Male archetypes: Warrior vs Hunter

I am, once again, examining what it means to be male.  I’ve just read through King, Warrior, Magician, Lover: Rediscovering the Archetypes of the Mature Masculine by Robert Moore and Douglas Gillette and my first impression is favorable.  Even though this is in the mythopoetic school of thought, which I generally don’t care for, I feel like this probably has some pretty useful stuff in it.

However, of the four archetypes covered, I’m finding the Warrior to be problematic.  Their image of the Warrior is essentially one of disciplined aggression in service to a larger cause.  Basically, when something needs to be killed, the Warrior is the guy to get it done.  I don’t disagree with this in broad strokes, but I find the overt association of this basic pattern with the making of war to be both unsettling and inaccurate.  Indeed, in their descriptions and examples they make liberal use of war imagery without any examination at all of whether or not war is a good idea to begin with.  They seem to have a strong assumption that humans killing one another, when done correctly, is a great thing.

Now, obviously sometimes things do indeed need to be killed and there’s very clearly part of the male psyche that revels in this role.  But I think this archetype can be described more robustly by pushing even further back into human history.  Long before we had groups large enough to warrant warriors to battle other groups, males were already enacting this role: they were hunters.

The Hunter archetype holds all the essential qualities of the Warrior, but without the whole slaughtering-people-to-further-somebody-else’s-political-agenda thing.  The Hunter is focused, disciplined, and all his will is bent on ending a life in the service of his people.  But his mission is not to kill other human beings for the expansion of power (or defending against others’ expansion), his mission is to kill so that he may provide sustenance to his people.  And in every traditional culture, the Hunter always held both the hunt and his prey to be sacred.  It was carried out with the utmost respect and devotion.  When was the last time you heard of a warrior who held his enemy to be sacred?

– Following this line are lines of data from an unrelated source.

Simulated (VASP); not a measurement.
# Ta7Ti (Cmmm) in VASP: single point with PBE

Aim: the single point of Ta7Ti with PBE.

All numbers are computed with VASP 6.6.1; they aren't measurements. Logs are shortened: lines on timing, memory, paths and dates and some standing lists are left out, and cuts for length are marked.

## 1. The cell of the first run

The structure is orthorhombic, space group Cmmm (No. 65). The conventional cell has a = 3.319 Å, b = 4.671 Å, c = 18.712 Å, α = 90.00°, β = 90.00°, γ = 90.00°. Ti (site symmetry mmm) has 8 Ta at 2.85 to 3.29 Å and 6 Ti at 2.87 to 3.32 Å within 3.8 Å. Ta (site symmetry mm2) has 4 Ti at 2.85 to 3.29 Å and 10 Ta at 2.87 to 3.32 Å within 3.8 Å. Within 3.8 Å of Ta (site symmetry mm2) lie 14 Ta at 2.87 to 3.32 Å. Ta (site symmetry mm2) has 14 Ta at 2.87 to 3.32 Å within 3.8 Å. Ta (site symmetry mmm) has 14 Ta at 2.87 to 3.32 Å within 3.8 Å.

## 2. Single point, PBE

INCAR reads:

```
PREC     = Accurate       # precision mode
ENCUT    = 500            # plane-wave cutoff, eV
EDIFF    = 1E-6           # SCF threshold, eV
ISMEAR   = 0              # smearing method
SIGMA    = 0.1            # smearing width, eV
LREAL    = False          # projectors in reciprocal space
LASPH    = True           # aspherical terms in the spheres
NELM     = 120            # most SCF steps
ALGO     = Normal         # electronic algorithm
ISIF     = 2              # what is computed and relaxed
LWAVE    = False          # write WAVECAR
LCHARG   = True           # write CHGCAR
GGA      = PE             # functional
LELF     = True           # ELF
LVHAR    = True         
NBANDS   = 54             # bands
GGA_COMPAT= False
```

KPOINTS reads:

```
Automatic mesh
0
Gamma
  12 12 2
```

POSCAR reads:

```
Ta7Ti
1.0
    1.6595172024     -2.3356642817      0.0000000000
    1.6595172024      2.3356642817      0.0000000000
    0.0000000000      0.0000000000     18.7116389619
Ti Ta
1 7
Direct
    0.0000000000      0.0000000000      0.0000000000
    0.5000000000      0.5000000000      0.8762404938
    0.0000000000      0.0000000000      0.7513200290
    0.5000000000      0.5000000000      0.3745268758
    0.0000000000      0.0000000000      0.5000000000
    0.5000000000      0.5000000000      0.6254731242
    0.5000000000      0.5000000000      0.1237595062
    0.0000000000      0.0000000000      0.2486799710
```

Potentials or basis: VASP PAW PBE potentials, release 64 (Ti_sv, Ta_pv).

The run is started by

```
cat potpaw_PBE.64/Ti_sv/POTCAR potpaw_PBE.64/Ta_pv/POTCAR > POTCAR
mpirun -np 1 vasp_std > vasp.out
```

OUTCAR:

I think a critical difference between these two perspectives can be found in modern psychology’s take on aggression.  It is largely divided into two types, affective aggression and predatory aggression.  Affective aggression is reactive and fear-based.  When something tries to bite you and you’re upset and bite back, that is affective aggression.  Predatory aggression is intentional and goal-oriented.  When there’s a fox in the hen house and you carefully hunt it down, that is predatory aggression.

(It’s worth noting that my very limited research seems to show psychology addressing predatory aggression primarily in terms of pathological behavior.  But any archetype which is repressed will always surface in shadow form, and the Hunter is no different.)

It seems to me that the Warrior is ultimately based upon affective aggression.  Wars are always fear-based.  Rulers hoard power out of their own fear and then lead their people to fear the "other".  Then the other (who is operating under the same dynamic) either attacks or is attacked and yet another senseless, reactive war ensues.

But the Hunter is ultimately based on predatory aggression.  He is, literally, the predator.  He knows he must kill to live and he carries out this task with intention and focus.  Instead of fearing or hating his prey, he holds it in the highest respect as the very sustainer of life.

So, based on my admittedly brief examination of the topic, I think it would be of value to explore the possibility that the Warrior is a shadow form of the Hunter.  This would place the Hunter as a primary human male archetype, and along with it a far more Life-oriented perspective on what it is to be a man.

3 Responses to “Male archetypes: Warrior vs Hunter”

  1. jessie Says:

    huh.

  2. David Bruce Leonard Says:

    This is very interesting.

    An important part of the Warrior archetype that is missing from the Hunter is the guarding of the perimeter. This can be against OTHER predators, both human and otherwise.

  3. Chris Says:

    That is certainly an aspect of the Warrior that is not present in the Hunter, but I’m not certain that it is applicable. Adult humans have no natural predators. And even the very smallest grouping of humans which could be said to have a perimeter to be guarded would be intimidating enough to keep away predators that might be tempted to hunt a baby human. It seems to me that the notion of guards only arose in conjunction with the Warrior as humans began our tragic pattern of warring upon each other.